Generally speaking, I have found Schaffhausen people are pretty basic friendly folk, but one gets the sense that pity does not have unlimited or unconditional patience here.

Continue down the hill to two more tiny Brockis…

The smallest of the two advertises itself as both a Brocki and a cafe.

Though one man’s trash is, more often than not, other men’s trash as well, I have to give credit where credit is due…

They make an extraordinarily good cup of coffee.

Follow the road all the way down to the tracks to find a large long complex of former railroad warehouses behind Swiss Customs.

There, two of these warehouses are Brockis as well.

Where does all this stuff come from?

Who is buying all this stuff?

I noticed the clientele and the service personnel seemed somewhat different than the folks shopping in the city centre.

Their clothes not as nice or trendy, their tattoos and scars more obvious, some foreign by accent or exotic by race.

Walk into town, wander the backstreets until you find the Tibet Shop, which brings to mind the adage:

“I used to complain about having no shoes until I met a man who had no feet.”

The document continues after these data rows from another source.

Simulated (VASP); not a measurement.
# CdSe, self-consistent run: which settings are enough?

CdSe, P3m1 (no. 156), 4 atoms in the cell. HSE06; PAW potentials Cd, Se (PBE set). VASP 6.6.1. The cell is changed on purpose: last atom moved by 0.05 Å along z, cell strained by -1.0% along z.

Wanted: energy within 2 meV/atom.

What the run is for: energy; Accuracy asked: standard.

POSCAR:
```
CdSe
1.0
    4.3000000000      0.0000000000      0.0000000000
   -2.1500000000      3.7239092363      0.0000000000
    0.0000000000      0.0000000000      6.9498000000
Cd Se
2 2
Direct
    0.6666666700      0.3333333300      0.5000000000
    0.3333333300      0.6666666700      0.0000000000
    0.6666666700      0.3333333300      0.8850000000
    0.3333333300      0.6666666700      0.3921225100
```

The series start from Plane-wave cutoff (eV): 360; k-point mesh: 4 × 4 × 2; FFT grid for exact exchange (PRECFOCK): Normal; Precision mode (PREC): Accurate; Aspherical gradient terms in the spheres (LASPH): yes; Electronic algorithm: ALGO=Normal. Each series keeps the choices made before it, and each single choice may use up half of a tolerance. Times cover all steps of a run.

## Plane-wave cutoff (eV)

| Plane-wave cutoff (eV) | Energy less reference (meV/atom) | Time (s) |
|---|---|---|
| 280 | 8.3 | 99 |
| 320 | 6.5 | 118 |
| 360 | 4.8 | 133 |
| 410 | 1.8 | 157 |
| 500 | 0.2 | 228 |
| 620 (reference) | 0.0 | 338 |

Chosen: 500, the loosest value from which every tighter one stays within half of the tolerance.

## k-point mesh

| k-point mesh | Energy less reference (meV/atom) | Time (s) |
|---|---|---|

It is hard to imagine living in a land where you are unable to determine your own future and where your basic human rights go unrespected.

It is hard amongst the Schaffhausen cobblestone streets, passing shop window after shop window advertising movies, literature and music that freely express thoughts, which in Tibet would result in prison and torture.

It is hard to complain about unemployment and underemployment or working conditions, when so many persons are forced to work in brutal situations in Chinese labour camps.

A place like the Tibet Shop in a prosperous city like Schaffhausen really drives home the message of how not only must we act locally but we must also think globally, for the rest of humanity outside our neighbourhoods.

Tibetan food and drink, clothes – some normal and some political with “Free Tibet” printed across them, a young Tibetan man, simultaneously shy yet welcoming, greets the customers with a respect his loved ones may not be experiencing back in his homeland.

On both a local level as well as an international one, truly for many of us:

“Oh, think twice,
‘Cause it’s another day
For you and me
In Paradise.

Oh Lord, is there nothing more anybody can do?
Oh Lord, there must be something you can say.”